I read my first steampunk book just a couple months ago. (Armored Hearts, by Pauline Creeden and Melissa Turner Lee if you really want to know.) Since then, the steampunk radar in my head goes off every time I pass a book cover with gears or cool goggles on it. Today we’re digging into steampunk and cyberpunk. While they both have the word punk in them, you’ll find they’re quite different.
Steampunk has not yet figured out exactly which genre it falls under — science fiction or fantasy. I’ve seen many people placing it under both, and it really comes down to which type of steampunk it is. But we’ll get into that in a moment. [grin]
Steampunk stories take place in a time period featuring steam-powered machinery or technological aspects of the 19th century. There are several different forms of steampunk — western steampunk (“wild west”), Victorian era steampunk (Britain), alternative world steampunk, steampunk romance, and even post-apocalyptic steampunk where the world has deteriorated (or advanced, depending how you look at it) into a reliance on steam power.

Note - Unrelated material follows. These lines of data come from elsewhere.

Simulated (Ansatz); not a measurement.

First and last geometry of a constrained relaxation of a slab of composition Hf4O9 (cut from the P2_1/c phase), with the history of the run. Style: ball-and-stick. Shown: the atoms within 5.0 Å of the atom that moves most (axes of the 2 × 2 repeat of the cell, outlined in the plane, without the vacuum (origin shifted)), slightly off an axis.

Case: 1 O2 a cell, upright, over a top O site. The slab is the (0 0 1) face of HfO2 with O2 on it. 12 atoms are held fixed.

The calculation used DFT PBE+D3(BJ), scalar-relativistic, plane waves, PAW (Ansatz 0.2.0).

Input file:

The Ministry of Peculiar Occurrences sums up the core of steampunk perfectly in one sentence:
Steampunk is modern technology — iPads, computers, robotics, air travel — powered by steam and set in the 1800s.
Some might debate limiting steampunk to only the 1800s, but the rest of the definition is spot-on. The stories often involve fictional machines like dirigibles (the cool picture at the start of this post), punk-type clothing such as goggles, and the invention of gadgets with futuristic technologies like giant robots, mechanical computers, etc.
Steampunk is defined mostly by the worldbuilding, era, and machinery. The story in itself can take whichever form or turn it desires inside such a world and still remain steampunk.
Authors H. G. Wells and Jules Verne would be considered steampunk authors if they were writing today. But aside from their books, here are some other steampunk novels — some from our own authors — that you can consider reading:
- Leviathan, by Scott Westerfield
- Armored Hearts, by Pauline Creedence & Melissa Turner Lee
- The Stark Brothers series, by Steve Rzasa
- Sherlock Holmes (the movie with Robert Downy Jr.) has also been labeled as steampunk.
Cyberpunk is solidly defined as a subgenre of science fiction. it is characterized by high-tech cybernetics (it’s okay, I had to look up that word, too) and a breakdown of the social order in which there is a strong sense of helplessness and loss of humanity. These books can be about virtual reality, artificial intelligence, megacorporations, cyborgs, clones, or hackers. Some cyberpunk books deliver the majority of action through cyberspace or virtual reality.
The characters in cyberpunk novels are often living on the edge of society, in an underground side of an electric civilization. Blade Runner and The Matrix are examples of movies with heavy cyberpunk themes. Cyberpunk also tends to cloud what it means to be “human” with its use of cyborgs, robots, and human body modification.
Where steampunk is defined by the world building and technology, cyberpunk is defined by a mixture of both world building and character journey: the cybernetic world building and the “low-life” social order. The state and plight of the characters is very important to determining if a novel can be called cyberpunk or not.
Examples of cyberpunk:
- Cinder, by Marissa Meyer (one of my favorites!)
- Eternity Falls, by Kirk Outerbridge
- Ready Player One, by Ernest Cline
- The Terminator movies
Which do you lean toward? Steampunk or Cyberpunk?